One of the big conclusions of our new research on certifications is that relatively few have traction in the job market—but what about the ones that do? What are the top five certifications in demand?

Overall, as reported in The Narrow Ladder: The Value of Certifications in the Job Market, the top 50 certifications account for two-thirds of all requests in job postings. The top five certifications represent a cross-section of what certifications can do for workers.

Some certifications are what we’ve described as Door Openers—qualifications that get you into a field. The Automotive Service Excellence (ASE) certification is a good example. You can certainly become an auto mechanic without the ASE–roughly 3 in 10 entry level auto mechanic openings request the certification. But having an ASE can both jump you to the front of the hiring line and raise your pay. The ASE is the equivalent of seven years’ experience in job postings, and applicants who have the ASE command a 21% salary premium.

A certification that serves a similar purpose in a white-collar occupation is Certified Public Accountant. While there are accounting positions that don’t require a CPA, getting a CPA opens a lot more doors and provides a significant salary premium.

Other certifications are Career Escalators, meaning that they are beyond entry level, but they enable workers to move upward. Usually Career Escalators demonstrate higher levels of specialization in a field. Without these certifications, your career may stall.
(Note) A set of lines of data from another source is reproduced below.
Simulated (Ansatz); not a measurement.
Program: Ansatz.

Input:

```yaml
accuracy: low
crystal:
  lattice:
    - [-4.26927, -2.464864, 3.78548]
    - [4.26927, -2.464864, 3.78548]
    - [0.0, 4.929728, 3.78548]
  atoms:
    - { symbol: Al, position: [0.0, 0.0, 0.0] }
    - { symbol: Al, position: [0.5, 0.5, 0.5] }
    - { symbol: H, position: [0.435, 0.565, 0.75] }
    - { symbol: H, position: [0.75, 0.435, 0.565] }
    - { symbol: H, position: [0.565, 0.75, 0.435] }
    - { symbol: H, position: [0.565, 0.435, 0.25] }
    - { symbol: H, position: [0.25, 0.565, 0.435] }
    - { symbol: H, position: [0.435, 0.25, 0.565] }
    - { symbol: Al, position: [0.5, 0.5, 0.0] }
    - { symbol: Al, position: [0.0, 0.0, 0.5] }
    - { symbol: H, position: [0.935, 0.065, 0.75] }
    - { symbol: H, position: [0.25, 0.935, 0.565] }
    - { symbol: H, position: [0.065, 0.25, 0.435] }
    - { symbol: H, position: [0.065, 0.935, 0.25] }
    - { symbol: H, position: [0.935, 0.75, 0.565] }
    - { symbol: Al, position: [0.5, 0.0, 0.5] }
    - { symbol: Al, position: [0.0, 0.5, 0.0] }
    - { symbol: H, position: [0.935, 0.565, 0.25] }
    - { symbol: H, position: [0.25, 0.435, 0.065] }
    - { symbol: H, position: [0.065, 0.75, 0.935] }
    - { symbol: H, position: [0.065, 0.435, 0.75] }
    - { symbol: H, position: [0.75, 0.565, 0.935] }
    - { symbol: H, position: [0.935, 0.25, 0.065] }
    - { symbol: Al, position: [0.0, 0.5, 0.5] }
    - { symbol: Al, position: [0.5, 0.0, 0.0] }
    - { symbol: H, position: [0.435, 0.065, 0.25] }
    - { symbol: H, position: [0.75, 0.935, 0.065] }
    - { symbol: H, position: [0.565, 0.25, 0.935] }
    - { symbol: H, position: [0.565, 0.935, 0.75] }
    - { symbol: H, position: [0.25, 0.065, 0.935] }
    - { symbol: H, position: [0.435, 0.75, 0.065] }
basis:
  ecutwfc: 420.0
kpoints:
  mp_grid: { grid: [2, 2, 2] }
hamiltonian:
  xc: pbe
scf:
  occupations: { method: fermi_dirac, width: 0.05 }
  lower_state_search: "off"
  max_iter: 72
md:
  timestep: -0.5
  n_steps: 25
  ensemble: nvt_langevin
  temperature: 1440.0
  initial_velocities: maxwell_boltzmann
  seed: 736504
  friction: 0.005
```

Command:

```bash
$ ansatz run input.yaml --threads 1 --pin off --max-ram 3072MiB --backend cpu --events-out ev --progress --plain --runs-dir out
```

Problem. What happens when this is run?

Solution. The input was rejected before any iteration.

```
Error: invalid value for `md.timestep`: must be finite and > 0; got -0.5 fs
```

Certified Information Systems Security Professional (CISSP) plays that role in the rapidly expanding field of cybersecurity. Many mid-level and senior positions in the cybersecurity field demand this qualification, and it is not for entry level workers. CISSP candidates must have five years’ experience even to be eligible. Cybersecurity postings asking for CISSP pay a net premium of 7%, or more than $6,000 per year on average.

One of the top five certifications, however, is a little different: it’s a Career Escalator qualification that applies to a wide range of occupations. This is the Project Management Professional certification (PMP), which is designed to demonstrate the ability to manage effectively, regardless of the field. To get the PMP, candidates must have at least 3,500 hours leading projects. Project Management job postings asking for a PMP pay 11% more than those that don’t, and on average that’s worth an additional $10,000 per year.

The bottom line: not every certification may pay off, but the certifications in high demand can pay off handsomely.